Ok, let me think for another 2 minutes …I think it is time that I fall back on Hadley Wickham and see what I can learn from the ggplot2 package
- The first thing that I did not transform the data inspite of seeing a non linear relationship between price vs carat.
> par(mfrow = c(1, 1))
> plot(log(diamonds$carat), log(diamonds$price)) |
It does look linear Let me contrast it with qplot
> print(qplot(log(diamonds$carat), log(diamonds$price))) |
- An additional insight makes a lot of sense carat vs density
> print(qplot(carat, x * y * z, data = dsmall)) |
- The other cutesy thing is to assign color or shape to categorical data
> print(qplot(carat, price, data = dsmall, colour = color))
> print(qplot(carat, price, data = dsmall, shape = cut)) |
- Got introduced to another feature called alpha
> print(qplot(carat, price, data = diamonds, alpha = I(1/10)))
> print(qplot(carat, price, data = diamonds, alpha = I(1/100)))
> print(qplot(carat, price, data = diamonds, alpha = I(1/10))) |
Aesthetics is also an art. For categorical variables, color and shape works well. Whereas shape works well for continous data.
If there is a huge dataset, obviously a loess type fits well. I have no clue about local regression functions. This is onething that I need to figure out as I go along. I have already downloaded a few books relating to it. One by Generalized Additive Models, -→ Hastie, T.J. and Tibshirani, R.J. (1990). Generalized Additive Models. -→ Hardel, W. (1990) Applied Nonparametric Regression. -→ Loader, C. (1999) Local Regression and Likelihood. -→ Chambers, J.M. and Hasite, T.J. (1993). Statistical Models in S. -→ Venables, W.N. and Ripley, B.D. (1994) Modern Applied Statistics with S-Plus.
God knows when I am going to read these books. Ok, there are 2 books out of the above list that are in my list that I have put on the wall. May be someday. The coming three days are holidays and I would ideally love to spend my entire time doing statistics. However I need to go for a workshop , a graphic workshop …
5.Anyways, coming back to loess provision in ggplot2 There is a way to specifying a set of geom. You can do this with a set of methods in a vector form c(…) etc Default method in ggplot2 is loess.
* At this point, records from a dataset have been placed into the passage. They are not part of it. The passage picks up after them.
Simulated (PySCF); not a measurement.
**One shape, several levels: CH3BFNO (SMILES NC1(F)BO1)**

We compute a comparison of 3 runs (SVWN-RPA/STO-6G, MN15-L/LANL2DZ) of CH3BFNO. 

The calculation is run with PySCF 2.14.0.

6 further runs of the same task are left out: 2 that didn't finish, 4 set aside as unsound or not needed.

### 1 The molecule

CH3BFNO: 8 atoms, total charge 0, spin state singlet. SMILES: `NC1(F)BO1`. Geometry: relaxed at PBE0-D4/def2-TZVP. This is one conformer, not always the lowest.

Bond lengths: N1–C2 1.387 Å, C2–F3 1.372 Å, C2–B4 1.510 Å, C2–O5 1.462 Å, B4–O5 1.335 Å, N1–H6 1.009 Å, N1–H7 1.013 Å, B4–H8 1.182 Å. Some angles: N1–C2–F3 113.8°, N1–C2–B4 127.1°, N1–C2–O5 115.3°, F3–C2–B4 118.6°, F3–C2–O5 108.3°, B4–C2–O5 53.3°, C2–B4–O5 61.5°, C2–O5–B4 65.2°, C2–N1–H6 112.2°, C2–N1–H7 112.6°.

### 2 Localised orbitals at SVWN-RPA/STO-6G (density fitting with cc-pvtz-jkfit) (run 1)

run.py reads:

> print(qplot(carat, price, data = dsmall, geom = c("point", "smooth"),
+ span = 0.1))
> print(qplot(carat, price, data = dsmall, geom = c("point", "smooth"),
+ span = 0.2))
> print(qplot(carat, price, data = dsmall, geom = c("point", "smooth"),
+ span = 1)) |
However this does not work if there are larger number of points. You can use mgcv library
> library(mgcv)
> print(qplot(carat, price, data = dsmall, geom = c("point", "smooth"),
+ method = "gam", formula = y ~ s(x)))
> print(qplot(carat, price, data = dsmall, geom = c("point", "smooth"),
+ method = "gam", formula = y ~ s(x, bs = "cs"))) |
One can also use lm to fit a linear model. One can load the splines package and use a natural spline
> library(splines)
> print(qplot(carat, price, data = dsmall, geom = c("point", "smooth"),
+ method = "lm"))
> print(qplot(carat, price, data = dsmall, geom = c("point", "smooth"),
+ method = "lm", formala = y ~ ns(x, 5))) |
- Now coming to the categorical variables, you can use jitter plot or boxplot
> print(qplot(color, price/carat, data = diamonds, geom = "boxplot",
+ color = "blue"))
> print(qplot(color, price/carat, data = diamonds, geom = "jitter"))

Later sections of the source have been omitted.